Runway success

BENT ANTENNA - Audrey N. Carpio (The Philippine Star) - June 28, 2013 - 12:00am

She’s the second eldest among a hustle of Herreras, barely a year younger than Teresa, the model-turned-art consultant for Solaire, followed by Rosario, editor of Status magazine and owner of Greyone Social, then Jon, a nightlife and events don and owner of Trilogy Boutique and Victoria, a model and host as well as columnist for Rappler. You get the idea: between the five of them, they run an empire that spans fashion, the arts and entertainment. Tina Herrera is the executive producer of Philippine Fashion Week and related productions, like Fashion Week TV,  Runway TV, Supermodel TV, you name it. You may think she’s the least visible sibling, but as a force behind the fashion scenes, she wields quite a lot of power, and she’s got more than 102k followers on Instagram to prove it.

Tina wasn’t particularly interested in fashion starting out, but as a family they were exposed to it early on, their grandmother teaching them how to sew their own skirts and pajamas. Teresa had always wanted to model and Rosario loved styling, so the two would set up their own photo shoots around Long Beach, California, but Tina wasn’t sure how exactly she could be a part of it. After high school, Teresa went back to the Philippines, joining Elite Look of the Year in 1995. Tina returned to the country as well.  “Joey Espino was in the midst of setting up a modeling agency, and they were looking for bookers and asked me if I wanted to try it out,” she recounts. “I said okay, sure, what do you have to do?” She was sent to Singapore and Hong Kong for training, then came back to set up CalCarries with the Espino brothers. “That’s where I learned how to negotiate contracts, coordinate schedules, represent models. I was straight out of high school.”

And that was where she found her niche. “I really loved the whole brand building, because you have to build a model’s career,” Tina says. “Negotiating contracts was really fun for me, I don’t know why.” In 1997, Cal Carries was launched as a corporation and Fashion Week was born. “When it was downtime for the agency, I would help them produce Fashion Week. It was a sister company and there were very limited resources. That’s how I started working in Fashion Week, little by little.”
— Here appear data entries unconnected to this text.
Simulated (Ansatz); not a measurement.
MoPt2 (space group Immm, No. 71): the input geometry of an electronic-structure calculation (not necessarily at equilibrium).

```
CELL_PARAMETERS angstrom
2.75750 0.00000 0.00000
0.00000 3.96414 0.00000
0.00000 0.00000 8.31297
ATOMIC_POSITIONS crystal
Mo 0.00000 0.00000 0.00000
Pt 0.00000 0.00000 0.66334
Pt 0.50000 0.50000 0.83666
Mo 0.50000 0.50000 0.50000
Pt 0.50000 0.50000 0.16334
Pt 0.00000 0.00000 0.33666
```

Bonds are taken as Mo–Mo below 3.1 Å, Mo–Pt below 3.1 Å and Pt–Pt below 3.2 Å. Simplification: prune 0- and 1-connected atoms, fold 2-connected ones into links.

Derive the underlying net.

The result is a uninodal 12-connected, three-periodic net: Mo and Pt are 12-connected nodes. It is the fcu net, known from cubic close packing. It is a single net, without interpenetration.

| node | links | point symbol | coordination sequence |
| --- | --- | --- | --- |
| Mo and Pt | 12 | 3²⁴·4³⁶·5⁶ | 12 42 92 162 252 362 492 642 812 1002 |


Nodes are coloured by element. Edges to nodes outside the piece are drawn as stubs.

Tina still really loved selling, so she was given opportunities to sell Fashion Week projects to clients, and by doing that she had to study what the other Fashion Weeks were doing around the world — how their industries were moving, what their pace was at, and why they were doing the things they were doing. “It made a lot of sense for them, but the Philippines wasn’t set up that way. Here designers were still considered artists, not businesses. But that’s also why Fashion Week was a great vision of Joey, because there was a need that needed to be fulfilled. Designers didn’t have a platform on which to promote themselves.”

Fashion shows, back then, were few and far between, save for the occasional gala shows which the designers had to raise money for themselves. The first few years of Fashion Week was all about brands, however, since there was an influx of foreign labels at the time. When Fashion Week was rebranded as Philippine Fashion Week in 2000, the first four Filipino designers to showcase their collections were Lyle Ibanez, Pepsi Herrera, Audie Espino for EsAc and Edwin Tan.

But it was in 2007, when they celebrated their 10th year, that the group realized they had to step up the game. “We really decided to take this seriously, it can’t be just events, designers, brand shows,” Tina says. “It would have to mean something, have to move businesses forward, and it would have to say something about what our country and what our fashion industry represents here.” They transferred to SMX, which gave them a serious space to work with and the ability to  put on simultaneous shows, and they reformatted the calendar to align with international fashion weeks, giving birth to the spring/summer season (which comes around in October)  and the holiday season (which transpires during summer.)

The professionalization of PFW set the stage for it becoming a springboard for collaborations and international attention. Designers were encouraged to show regularly and each season, to show to buyers, media and clients that they were consistent and that they were evolving. “We give priority to those who want to treat it as a business that ones who have their companies set up, they’re paying their taxes, contributing to the industry, hiring people. Those are the ones we want to focus on,” she states. Michael Cinco, for instance, was “discovered” at Philippine Fashion Week. The designer was already working for a Dubai fashion house, but he wanted to create his own brand, and hit Tina up on Facebook. He showed a 10-piece collection over two seasons before he was given a solo show. And the rest, as they say, is impalpable.

Lesley Mobo also held his first gala at the MOA Arena. Ezra Santos, another top Filipino designer crafting ornate gowns for Arab women, was introduced to us through Cinco. Going the other route, designer Angelo Estera now works in Dubai after being exposed on PFW, and these are just a few examples of the kind of movement generated from the runways. Most of them had or will have a Bench collaboration of some sort.

“It’s a lot of responsibility,” Tina replies when asked about why she loves her job. “I love the work because of the opportunity it provides people, and I think it’s a blessing really to be in a position where you can help people. We want to see the Philippines grow, we want to see designers succeed, and we want to get global media coverage. Filipinos deserve this.”

No one can say the Herreras didn’t work extremely hard to get where they are. But each of them, in their own way, are still discovering their paths and surprising their audiences along the way. “We didn’t know we’d all end up here,” Tina says. “Do what you feel is right and everything else will unfold.”